PhDs Nuts10/14/2017, 11:52:34 PM21 votes

"We want supports to have more agency, so we're going to make one class of supports vastly superior and force them to build and play the exact same way."

Dasdi9610/15/2017, 1:05:44 AM14 votes

The reason why I stopped playing support at all. It has degraded into playing a bunch of items and not an actual champion. I can miss all my skillshots but it won't matter as long as I clicked my shield on the adc. Season 4/5 supporting was much more fun despite having less gold.

ModCaptainMårvelous10/15/2017, 6:09:58 AM14 votes

It should be fifty-fifty.

In a perfect world, champions are chosen for their strengths but items also allow champions to circumvent weaknesses (But not completely) or boost their strengths. Items like Redemption, Ardent, etc are good because...

  • They don't help EVERY SINGLE SUPPORT (Braum with ardent gigalul)
  • They are itemized to help certain supports.
  • They expand a champion's strength (Healing/shielding) or help minimize a weakness (Knight's vow helping to circumvent cheaper support builds)

The problem is that these items are overtuned...but is the item itself a bad thing? Not really. In a perfect world, Ardent is something you can take if you have a rapid-fire ADC while boosting your shielding. In lieu of that, you could take redemption to help your team survive longer or chalice if you deal more damage. Again, this is an ideal world where everything is balanced.

Are these items out of line? Yes. Is it because they purely exist? IMO, no.

Niaphim10/15/2017, 12:39:24 AM12 votes

Riot got rid of old items such as old herald and aegis because they said you couldn't visually see the buff

This made me laugh actually. I remember they used almost exactly this very phrase to justify removing auras. But then we get PD, DD and Knight's Vow. Then also the keystone that redirects damage (forgot how it's called). Totally different and much more visible effects (/s), I see what you did there, Riot.
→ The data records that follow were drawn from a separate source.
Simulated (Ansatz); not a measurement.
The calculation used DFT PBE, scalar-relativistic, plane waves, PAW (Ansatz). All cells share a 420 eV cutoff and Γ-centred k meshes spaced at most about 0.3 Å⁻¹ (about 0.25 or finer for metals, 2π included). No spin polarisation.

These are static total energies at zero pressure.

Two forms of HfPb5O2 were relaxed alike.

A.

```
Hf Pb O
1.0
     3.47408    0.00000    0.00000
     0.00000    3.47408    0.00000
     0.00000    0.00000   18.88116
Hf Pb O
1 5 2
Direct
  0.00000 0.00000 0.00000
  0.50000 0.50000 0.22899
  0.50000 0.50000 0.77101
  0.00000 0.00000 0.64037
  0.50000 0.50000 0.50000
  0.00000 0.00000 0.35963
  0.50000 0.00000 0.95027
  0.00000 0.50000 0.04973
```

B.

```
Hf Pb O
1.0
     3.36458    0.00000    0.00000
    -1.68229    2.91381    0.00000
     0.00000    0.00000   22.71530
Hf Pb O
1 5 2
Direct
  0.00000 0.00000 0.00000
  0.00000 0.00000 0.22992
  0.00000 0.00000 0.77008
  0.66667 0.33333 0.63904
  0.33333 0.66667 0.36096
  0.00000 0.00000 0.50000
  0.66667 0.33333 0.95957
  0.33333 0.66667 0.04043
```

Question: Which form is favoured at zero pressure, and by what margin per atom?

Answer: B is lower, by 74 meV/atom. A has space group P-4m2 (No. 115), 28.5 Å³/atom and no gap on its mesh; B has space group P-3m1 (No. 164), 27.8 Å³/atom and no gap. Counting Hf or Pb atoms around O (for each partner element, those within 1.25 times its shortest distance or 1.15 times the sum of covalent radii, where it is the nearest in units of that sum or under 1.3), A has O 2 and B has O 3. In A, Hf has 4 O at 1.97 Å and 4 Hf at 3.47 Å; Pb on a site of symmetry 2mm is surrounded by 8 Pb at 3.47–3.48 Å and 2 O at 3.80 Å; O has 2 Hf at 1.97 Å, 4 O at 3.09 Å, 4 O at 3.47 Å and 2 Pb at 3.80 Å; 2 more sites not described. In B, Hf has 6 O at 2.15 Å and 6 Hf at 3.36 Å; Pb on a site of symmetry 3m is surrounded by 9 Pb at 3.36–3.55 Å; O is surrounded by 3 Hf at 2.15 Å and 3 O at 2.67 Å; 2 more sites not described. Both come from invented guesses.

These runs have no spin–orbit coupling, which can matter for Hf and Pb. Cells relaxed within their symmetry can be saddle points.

YambrinZ10/15/2017, 10:11:21 AM9 votes

Riot decided to enforce a meta. This is what results when they enforce a meta. I remember when the game was fun when the meta was whatever the hell you wanted it to be....that was back in season 2 though.

SpongebobIsLife10/15/2017, 8:05:22 PM7 votes

Legit. During the casting of one of the worlds games, one of the supports died, and deficio (i think) said oh ardent censor is down baron should be pretty free now. -_- They legit said ardent censor...not the champ's name...just ardent censor is down...Let that sink in.

Miku Append10/15/2017, 1:11:25 AM5 votes

Supports just aren't allowed to carry, that's all.

General Esdeath 10/15/2017, 4:56:17 AM5 votes

My question is why does Riot insist on making the "META" thing so OP it's not even funny? I remember at some point they said that Malph top Yasuo mid was meta because it was simply unstoppable at the time due to 5 man pushing pressure. But you could still beat it. Now? Can't really beat meta strats unless the enemy goofs.

Fairyfleur10/15/2017, 2:37:36 AM5 votes

It feels as if I get a bad item 3107 or item 3190 half my power goes down the drain.

Bolganone10/15/2017, 8:43:46 AM4 votes

This season has honestly been a fucking joke when it comes to support balance. First half of the season building redemption + locket on every single support regardless of whether you were a tank or a squishy mage, because those 2 items were just that absurd. Second half of the season abusing ardent censer as much as possible because the item itself is more important than the champion you play, and it's pretty obvious this is indeed the case because the worse your champion is at abusing it, the worse it performs (just compare nami's stats to other healers/shielders).

The Archive10/15/2017, 4:43:24 AM3 votes

To some degree supports have always been items; it's not a new thing. Just look back before trinkets. Supports were warding bots. Mobos and wards.

Thilmer10/15/2017, 2:48:59 PM3 votes

I have stopped playeing support completely because rigth now playing as a support is: "Pick and enchanter, buy ardent censer and spam heals or shields".

I feel a bot could do the support job better tan a human rigth now, and that's sooo boring.

Paletongue10/15/2017, 8:03:18 PM3 votes

Does anyone remember when a support was chosen because of what they brought to the team?

No, all i remember is when supports were picked because _someone _ needed to to ward everything

2Behold10/15/2017, 12:37:25 PM2 votes

Im pretty low elo but like I find in all my support games unless im playing support like Rakan Soraka Nami I only build the gold item and item 2049 item. So maybe im lower because I dont build all the op support items but at least in my elo i find I can support just fine without them.

bleufromage10/15/2017, 4:19:11 AM2 votes

I get what you mean but if you think about it supports are there for thier utility. It doesn't matter if you taking Braum for his tank and peel or sona for her dmg and heals their job is to provide utility. So since they aren't inherently full of stats they get items with powerful utilities (some active some passive). What good will items that give stats be to supports? They will be carries with utility kits.